Sunday, July 26, 2015

Flags can deny facts

Bill Knight column for Thurs., Fri., or Sat., July 23, 24 or 25

Rewriting history to claim the Civil War wasn’t really about slavery is a fantasy, like claiming the Union was saved by Abraham Lincoln, Vampire Hunter.

Following the Confederate flag furor, there’s news that Texas schools this fall will have history textbooks that stress state’s rights, not slavery, as the main cause of the Civil War.

Within days of a white racist murdering nine African Americans in a South Carolina church, a bipartisan demand to get rid of the divisive symbol bore fruit, and Confederate flags were removed from its capitol. Some still object, saying it’s part of the South’s heritage and should still fly.

Of course, the answer to hate speech isn’t censorship but more speech. So just as Nazis should have the right to march in predominantly Jewish communities or the Ku Klux Klan should have the right to leaflet neighborhoods, Americans have the right to fly the Confederate flag. People offended by that symbol of white supremacy – or a swastika or burning cross – can counter with facts, also protected by the First Amendment.

That said, the Klan, Hitler Youth and fans of the defeated Confederacy cannot expect displays to be underwritten by public funds. Using tax money to display them is an endorsement, advocating beliefs.

And it’s difficult for children to argue with “endorsed” schoolbooks altered by politicized officials, even if they’re dead wrong.

I was a child of about 10 at the Civil War centennial, when dime stores sold cap guns that shot cork mini-balls, and blue and gray felt caps to wear playing in backyards. I became fascinated by rebel officers Stonewall Jackson and J.E.B. Stuart – until my dad pointed out that they owned slaves.

Southern leaders wanted to enslave people, according to their own documents, and became traitors.

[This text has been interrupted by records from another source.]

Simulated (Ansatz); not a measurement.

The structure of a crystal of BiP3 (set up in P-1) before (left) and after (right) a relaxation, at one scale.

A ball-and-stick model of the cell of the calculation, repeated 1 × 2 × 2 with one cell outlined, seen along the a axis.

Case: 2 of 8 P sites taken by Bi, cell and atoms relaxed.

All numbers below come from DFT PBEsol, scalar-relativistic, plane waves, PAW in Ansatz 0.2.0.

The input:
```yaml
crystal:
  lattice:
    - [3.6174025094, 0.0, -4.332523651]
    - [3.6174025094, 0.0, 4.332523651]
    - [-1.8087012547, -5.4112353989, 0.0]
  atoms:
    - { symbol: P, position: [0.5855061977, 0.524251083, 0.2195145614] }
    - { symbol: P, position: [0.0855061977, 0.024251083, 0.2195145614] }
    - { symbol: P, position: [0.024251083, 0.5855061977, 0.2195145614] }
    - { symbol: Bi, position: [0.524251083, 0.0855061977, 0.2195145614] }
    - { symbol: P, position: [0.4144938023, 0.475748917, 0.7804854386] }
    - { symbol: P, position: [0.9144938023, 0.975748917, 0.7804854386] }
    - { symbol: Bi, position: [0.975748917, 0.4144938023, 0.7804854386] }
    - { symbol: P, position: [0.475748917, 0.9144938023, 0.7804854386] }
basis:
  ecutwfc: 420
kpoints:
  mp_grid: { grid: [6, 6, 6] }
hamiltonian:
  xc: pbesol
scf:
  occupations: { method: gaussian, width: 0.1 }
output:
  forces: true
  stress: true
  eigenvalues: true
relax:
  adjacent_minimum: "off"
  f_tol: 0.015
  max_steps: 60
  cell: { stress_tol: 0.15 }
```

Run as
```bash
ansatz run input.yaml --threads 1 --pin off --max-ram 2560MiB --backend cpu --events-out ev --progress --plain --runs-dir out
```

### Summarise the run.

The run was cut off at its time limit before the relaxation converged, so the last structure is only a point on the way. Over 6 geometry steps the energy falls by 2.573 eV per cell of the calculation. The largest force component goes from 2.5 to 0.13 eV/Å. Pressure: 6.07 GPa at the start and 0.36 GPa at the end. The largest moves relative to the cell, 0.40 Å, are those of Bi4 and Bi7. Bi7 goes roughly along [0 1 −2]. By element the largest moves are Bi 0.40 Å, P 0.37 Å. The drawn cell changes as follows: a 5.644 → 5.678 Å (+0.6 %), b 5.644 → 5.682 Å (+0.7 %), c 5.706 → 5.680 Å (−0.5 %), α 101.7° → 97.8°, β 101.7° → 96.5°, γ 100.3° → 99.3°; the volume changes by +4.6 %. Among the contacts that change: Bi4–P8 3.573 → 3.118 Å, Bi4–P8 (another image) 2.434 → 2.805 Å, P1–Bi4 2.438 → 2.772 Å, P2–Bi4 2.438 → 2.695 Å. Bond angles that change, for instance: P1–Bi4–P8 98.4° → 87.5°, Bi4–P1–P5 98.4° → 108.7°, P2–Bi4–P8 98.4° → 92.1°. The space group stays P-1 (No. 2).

Confederate Vice President Alexander Stephens admitted that in his 1861 “Cornerstone Speech,” in which he claimed “the great truth that the Negro is not equal to the white man.”

Slavery, Stephens told a Savannah, Ga., audience, is “the immediate cause of the late rupture.”

But today’s 10-year-old Texans will be indoctrinated that slavery was a “side issue” to states rights, as Texas’ State Board of Education sanitized books for the country’s second-largest textbook market – even omitting mentions of the Klan and the unjust “Jim Crow” caste system.

American Historical Association director James Grossman told the Washington Post, “The war happened only because of the determination of the leadership of 11 states to defend the right of their residents to own other human beings.”

It’s not just academics. Jeremy Stern of the conservative Thomas B. Fordham Institute said the Board was “molding the telling of the past to justify its current views.”

And Republican Rod Paige, a member of President George W. Bush’s Cabinet, said, “We may not like our history, but it’s history.”

Indeed, Southern states’ 19th century secession announcements didn’t pretend otherwise. South Carolina’s complained about the U.S. government’s hostility “to the institution of slavery.” Mississippi’s said it “identified with the institution of slavery” and blasted the North because it “advocates equality.”

(Ironically, Mississippi also accused the North of “prejudice” against it, of destroying “the last expectation of living together in friendship and brotherhood,” and cited “justice” in its action.)

Incidentally, Lincoln’s home state isn’t without its share of shame. The late, great Illinois author and politician Paul Simon in his book “Lincoln’s Preparation for Greatness: The Illinois Legislative Years” recalled an 1862 vote by Illinoisans to “not admit additional Negroes into the state” and “not to allow Negroes to vote or hold office.”

But the South started the war – over slavery. South Carolina, again, dismissed emancipation for African Americans as foolish since they’re “incapable of becoming citizens.”

Today, U.S. citizens of all colors and creeds have rights – to wave flags and also to vote and to learn facts from our past.

Rewriting the past hurts the present and our future, replacing lessons learned with fantasies.